Despite the fall in global oil price from US$94 per barrel in January 2014 to US$50 in the beginning of January this year, local petroleum and diesel prices remained the same.
“Although the global oil price has dropped sharply, local fuel prices are not falling. Usually when the global oil price increases, local prices should also follow suit. But local business people seem to focus much on benefit. They should cut the fuel prices when global oil price decreases so that it can match the international market,” said Dr Khin Maung Nyo, a writer.
“The global oil price has been dropping for quite some time, but local fuel prices are not dropping. Previously, only one person has the permit to import edible oil. Even though the oil market has been liberalised, it still seems the same. It has to import separately using oil tankers because other ships are not allowed to carry fuel. Thus, if we want to use oil for our factories, we have to buy with the price they sell. This should not be the case,” said a local business person.

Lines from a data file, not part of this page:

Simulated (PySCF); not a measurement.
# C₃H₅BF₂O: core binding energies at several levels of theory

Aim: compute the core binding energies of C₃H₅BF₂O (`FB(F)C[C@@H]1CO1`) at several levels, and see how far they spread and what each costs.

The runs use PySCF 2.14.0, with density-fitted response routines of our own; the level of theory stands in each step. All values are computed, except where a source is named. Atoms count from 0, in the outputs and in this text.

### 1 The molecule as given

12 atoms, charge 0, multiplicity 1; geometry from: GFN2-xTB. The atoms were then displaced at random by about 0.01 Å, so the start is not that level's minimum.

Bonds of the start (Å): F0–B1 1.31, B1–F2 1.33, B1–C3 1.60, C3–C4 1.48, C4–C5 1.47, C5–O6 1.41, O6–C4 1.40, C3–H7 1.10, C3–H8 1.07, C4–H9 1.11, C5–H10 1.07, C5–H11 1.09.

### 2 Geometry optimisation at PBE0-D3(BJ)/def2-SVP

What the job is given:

Those who are permitted to import oil from foreign countries include people that import oil for their own use as well as those who sell by opening private fuel stations. Yet, some do not import but just purchase the already-imported oil and sold them at their private stations. Local business people want the oil importers to reduce local oil prices since the international price has been falling.
On December 5, 2014, local petroleum price was US$3.7 per gallon, diesel: US$4.3, octane: US$4.23 and advanced diesel: US$4.455 while the international petroleum price was US$1.79 per gallon. On January 2, 2015, it costs US$0.8 for a litre of petroleum, US$0.78 for a litre of diesel, US$0.75 for a litre of octane and US$0.85 for a litre of advanced diesel respectively in local while it costs US$53.27 for a barrel of crude oil in international market.